On the evening of April 3, *ST Jilun (600355) announced that, because the company’s daily closing total market capitalization had remained below 500 million yuan for 20 consecutive trading days, it had officially met the forced delisting criteria for trading-type delisting. The Shanghai Stock Exchange has issued it a “Preliminary Notice of Termination of Listing.” The company’s shares have been suspended from April 7, becoming the first listed company on the Shanghai market to be forcibly delisted in 2026.
From a former “Optics Valley” star enterprise, to now quietly saying goodbye to the A-share market, the end of *ST Jilun is driven by the compounded effects of a seven-year stretch of massive performance losses, failure of internal controls, and multiple instances of regulatory violations and warnings.
Public information shows that the predecessor of *ST Jilun, Jilun Electronics Co., Ltd., was established in December 1994, founded under the leadership of Zhang Xueyang. In June 2002, it was listed on the Shanghai Stock Exchange, becoming the first listed company in China initiated solely by natural persons. At its peak, it held a place in niche markets such as public communications terminal equipment and identity recognition. It is also one of the representatives of private technology enterprises in Hubei’s Optics Valley. Its main business covers three segments: intelligent manufacturing, commercial intelligent terminals, and software information services. Its core products include industrial sewing equipment servo systems, ID card reading and verification devices, IoT charging devices, and intelligent connectivity solution offerings.

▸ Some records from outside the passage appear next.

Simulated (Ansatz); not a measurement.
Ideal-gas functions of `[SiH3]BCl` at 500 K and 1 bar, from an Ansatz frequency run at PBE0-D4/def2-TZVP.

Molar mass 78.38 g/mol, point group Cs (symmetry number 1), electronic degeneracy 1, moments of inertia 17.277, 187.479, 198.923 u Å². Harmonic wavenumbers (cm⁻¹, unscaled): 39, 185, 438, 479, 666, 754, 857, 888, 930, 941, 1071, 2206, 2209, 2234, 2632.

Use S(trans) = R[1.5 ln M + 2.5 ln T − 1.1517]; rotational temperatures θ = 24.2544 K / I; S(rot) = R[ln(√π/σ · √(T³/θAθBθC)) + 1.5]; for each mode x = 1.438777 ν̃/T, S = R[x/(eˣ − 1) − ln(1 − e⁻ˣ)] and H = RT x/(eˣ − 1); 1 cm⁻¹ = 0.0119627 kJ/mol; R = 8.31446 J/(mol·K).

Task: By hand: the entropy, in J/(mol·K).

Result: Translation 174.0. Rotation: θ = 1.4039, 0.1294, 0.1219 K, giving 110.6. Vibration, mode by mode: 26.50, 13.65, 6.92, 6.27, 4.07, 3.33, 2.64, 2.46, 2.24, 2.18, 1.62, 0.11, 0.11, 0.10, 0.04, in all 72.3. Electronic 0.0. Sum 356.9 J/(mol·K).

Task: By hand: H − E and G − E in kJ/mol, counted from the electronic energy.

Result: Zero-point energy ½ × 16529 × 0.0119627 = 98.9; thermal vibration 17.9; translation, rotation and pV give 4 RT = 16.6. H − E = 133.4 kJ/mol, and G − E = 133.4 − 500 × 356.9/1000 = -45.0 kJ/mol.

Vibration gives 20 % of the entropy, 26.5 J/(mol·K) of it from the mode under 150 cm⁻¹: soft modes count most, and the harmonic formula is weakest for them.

However, as communication technology has accelerated in its iteration and upgrades and industry competition has grown increasingly fierce, the company failed to keep pace with the pace of industrial upgrades in time. Its core businesses continued to shrink, its market competitiveness declined year by year, and it gradually fell into operating difficulties. The sustained deterioration of financial data is the core root cause of *ST Jilun moving toward delisting.
A reporter’s review of its recent financial reports shows that the company has been stuck in a pattern of continuous losses since 2019. To date, it has had seven consecutive years of negative net profit, forming a vicious cycle of “weak revenue performance, expanding losses, and drying up cash flow.” In 2023, the company’s loss was 43.36 million yuan. In 2024, the loss amount narrowed slightly but was still 42.06 million yuan. The 2025 annual performance forecast released in January 2026 indicates that the company expects a full-year net loss of between 39.50 million yuan and 45.50 million yuan. Moreover, after deducting, its operating revenue is only about 86.22 million yuan, far below the 300 million yuan financial-type delisting red line.
As of the end of the third quarter of 2025, *ST Jilun’s total assets were only 252 million yuan, while total liabilities were 148 million yuan. Its asset-liability ratio is close to 60%. Net assets are less than 104 million yuan, and the capital chain is on the verge of breaking. Net cash flow from operating activities has been net outflow for years. In the first three quarters of 2025, the net outflow reached 8.8598 million yuan, making it impossible to sustain daily operations. Persistent performance losses have thoroughly destroyed market confidence. Since the beginning of 2026, the company’s stock price has entered a “cliff-like” decline, with a cumulative drop of 74.11% within the year—laying the groundwork for delisting.
It is worth noting that the failure of internal controls and multiple regulatory penalties for violations have further accelerated *ST Jilun’s delisting process. In December 2020, the Hubei CSRC found that the company had multiple violations, including that in 2018, various expenses were accrued across reporting periods, resulting in under-accrued expenses of 36.699 million yuan; this artificially inflated the company’s profit for that year by accounting for 33.32% of the net profit for the period. The company used inconsistent inventory impairment provision methods for different entities but failed to disclose it as required. From 2018 to 2019, the internal control self-assessment reports stated “no material defects,” but in fact there were internal control weaknesses such as chaotic seal management and non-compliant meeting records.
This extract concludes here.